With Surf, Chance the Rapper and his friends have pulled off one of the greatest bait-and-switch schemes in modern popular music. What was originally billed as a straight-forwards follow up to the Chicago emcee’s 2013 surprise hit mixtape Acid Rap is finally upon us after almost a year of fake-outs, and it’s not even a Chance the Rapper album.
Chance is merely a member of an ensemble of musicians fronted by Nico Segal, a relatively unknown trumpet player and music fusion aficionado who goes by the stage name Donnie Trumpet. There is no doubt that this tactic will alienate quite a few casual fans, but maybe that’s the point of all this: to show that good music is about more than just recognizable names. Maybe the whole thing really is a social experiment as the name of the band implies, to see how far fans are willing to follow the artists they idol. And maybe (and this seems the most likely) these guys just want to make a great album about being happy and positive, and they don’t give a f**k about who listens.
Segal has had an impressive career in his near-21 years of age, including a gig as part of Frank Ocean’s touring band, but he originally started as a trumpet player for the Chicago-based indie/hip-hop/neo-soul fusion act Kids These Days, which also featured Vic Mensa. Mensa, a longtime collaborator and friend of Chance is conspicuously absent from Surf, although it makes sense seeing he’s been busy collaborating with Kanye West and getting signed to Roc Nation and all that.
While his buddy is finally getting the fame he deserves, Chance has been consciously avoiding the spotlight, following a massive tour and a string of high profile appearances on tracks by the likes of Madonna, James Blake and even Justin Bieber. Nowadays, he seems more focused on promoting other members of his community.

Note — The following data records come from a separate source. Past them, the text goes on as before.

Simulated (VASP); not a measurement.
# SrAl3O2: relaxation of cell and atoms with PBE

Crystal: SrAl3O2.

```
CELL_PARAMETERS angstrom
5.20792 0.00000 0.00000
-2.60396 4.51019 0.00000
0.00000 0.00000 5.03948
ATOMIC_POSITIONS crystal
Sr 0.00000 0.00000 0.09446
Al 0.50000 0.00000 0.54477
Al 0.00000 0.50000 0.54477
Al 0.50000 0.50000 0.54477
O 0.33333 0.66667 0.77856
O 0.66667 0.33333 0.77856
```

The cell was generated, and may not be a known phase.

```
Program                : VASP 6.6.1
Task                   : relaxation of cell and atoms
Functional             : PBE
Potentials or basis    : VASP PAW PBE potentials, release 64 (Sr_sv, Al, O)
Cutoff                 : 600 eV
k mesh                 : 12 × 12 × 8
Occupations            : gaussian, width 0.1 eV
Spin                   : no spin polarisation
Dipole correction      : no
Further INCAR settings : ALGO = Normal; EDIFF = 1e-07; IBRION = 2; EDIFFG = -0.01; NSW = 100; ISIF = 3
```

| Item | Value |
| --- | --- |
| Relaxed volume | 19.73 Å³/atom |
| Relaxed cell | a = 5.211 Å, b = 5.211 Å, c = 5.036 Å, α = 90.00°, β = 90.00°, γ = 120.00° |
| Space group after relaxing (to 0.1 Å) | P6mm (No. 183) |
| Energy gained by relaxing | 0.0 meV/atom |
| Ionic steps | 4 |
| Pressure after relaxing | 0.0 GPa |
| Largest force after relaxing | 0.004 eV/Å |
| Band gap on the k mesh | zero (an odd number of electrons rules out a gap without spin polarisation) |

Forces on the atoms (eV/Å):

In addition to hosting open mic nights in his home neighborhood, Chance packs Surf full to the brim with up and coming Chicago voices, like R&B crooner extraordinaire Jeremih, and emcee/singer double threat NoName Gypsy. Even though Surf is packed to the brim with guests, they are always utilized carefully and constructively, and the bright sonic textures that the band creates never feel lost or obscured.
In addition to the songwriting and instrumental arrangements, the production here is pretty spectacular throughout. There are quite a few moments that feel reminiscent of Flying Lotus’ recent work, especially “Rememory” which features an awesome cameo appearance from Erykah Badu at the end. In addition to the Medulla Oblongata, Surf has quite the list of star features, which is typical of the first release after a breakout mixtape.
J. Cole continues his tradition of delivering feature verses that are better than his album material, as does Big Sean, even Busta Rhymes, who I’ve never been a fan of, manages to translate his manic energy surprisingly well to the marching-band-inspired “Slip Slide“, which also features a great appearance from Janelle Monae. This song, and lead single “Sunday Candy” are really the only songs on the album that feel like an extension of Acid Rap – the rest is uncharted territory.
While the band manages to coax out some good verses out of artists I’ve never been a fan of, even their best efforts can’t pull anything worthwhile out of Migos’ Quevo, whose typical turnt-up nonsense feels incredibly out of place amongst the main lyrical themes present on the rest of the album. While a couple of the featured artists do mention drugs and sex, Chance barely mentions such topics, instead opting to talk about positivity, spirituality, the importance of music, and the unimportance of trying to be cool.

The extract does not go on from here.